Chips from the White House
A collection of letters, conversations, diaries, addresses and speeches from the first 20 Presidents of the United States of America.
This audiobook is an abridged version of the full text.
The following audio contains outdated references about race. In the interest of historical authenticity, we have decided to keep these in to continue to examine the most uncomfortable moments of history, rather than claiming these prejudices never existed.
The themes and ideas discussed by the US Presidents nearly 200 years ago, still feel important and contemporary today. The emancipation of man, sovereignty, autonomy and self-determination are some of the subjects that were occupying the minds of the great fathers back then and have been proven prescient, today, in our modern day and age. The freedom of former slaves, the fight for equal rights for all American citizens, and the need for universal education were central not only in the structure of the US State but also chart the development of thought about what it meant to be an American citizen; living under a republican system, one that gives every man the chance to be the head of the state or to decide who will be one, with no hereditary succession. A new system free of the shackles of European monarchy.

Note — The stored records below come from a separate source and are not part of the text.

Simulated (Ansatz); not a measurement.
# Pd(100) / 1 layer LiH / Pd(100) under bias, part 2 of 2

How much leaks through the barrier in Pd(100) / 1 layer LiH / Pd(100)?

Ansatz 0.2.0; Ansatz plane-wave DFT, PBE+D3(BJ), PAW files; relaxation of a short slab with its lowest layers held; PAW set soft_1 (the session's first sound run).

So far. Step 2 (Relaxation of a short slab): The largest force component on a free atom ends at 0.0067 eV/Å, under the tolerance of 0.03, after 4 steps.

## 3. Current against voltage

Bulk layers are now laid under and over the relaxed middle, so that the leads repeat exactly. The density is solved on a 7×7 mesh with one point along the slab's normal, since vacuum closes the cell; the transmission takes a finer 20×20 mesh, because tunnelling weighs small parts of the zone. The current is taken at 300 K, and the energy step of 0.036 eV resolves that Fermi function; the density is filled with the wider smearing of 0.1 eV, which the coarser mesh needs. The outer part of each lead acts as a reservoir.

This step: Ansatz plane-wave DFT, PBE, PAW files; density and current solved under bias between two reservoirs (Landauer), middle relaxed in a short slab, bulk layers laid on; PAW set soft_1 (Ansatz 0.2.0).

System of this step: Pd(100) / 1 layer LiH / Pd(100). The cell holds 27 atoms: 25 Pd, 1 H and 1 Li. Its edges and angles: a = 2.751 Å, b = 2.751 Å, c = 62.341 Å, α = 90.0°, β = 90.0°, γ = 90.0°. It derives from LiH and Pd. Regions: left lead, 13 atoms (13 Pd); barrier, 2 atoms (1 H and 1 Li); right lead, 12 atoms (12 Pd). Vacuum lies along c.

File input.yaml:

The book was published in 1881, and almost all the Presidents till the last, Garfield, were addressing similar issues and thorny subjects which sadly haven't been resolved fully to our day. For this alone we think this is a remarkable book, worth a listen in order to offer a sense and a perspective of the struggle that still continues to this day. On the streets across the USA, but also in the corridors of The White House too, and in reality throughout much of our modern world.
From the Preface of the book:
"The present volume is not intended to be so much a contribution to political science, as to exhibit an interesting phase in American history, as it appears in the opinions, upon a variety of subjects of general interest, political and otherwise, of the men who, during the period of nearly a century, have successively reached the highest position in the Republic. It is an
occasion for just pride for ourselves, and cheering anticipations for mankind, that, beyond all precedent in ancient and modern times, in the regular succession of rulers, the chief magistrates of the United States have all been men of fair reputation and abilities, and many of them men of superior intellectual capacity and singular devotion to the interests of humanity and freedom. This fact speaks loudly in favour of popular self-government, as opposed to hereditary rule. In this important respect, as in other ways, the people have never failed to show their capacity to manage their own affairs. And the history of the past furnishes a guarantee, that no man of feeble ability or questionable morality can hereafter gain the suffrages of the free citizens of America, to represent and execute their will in the highest office in their gift".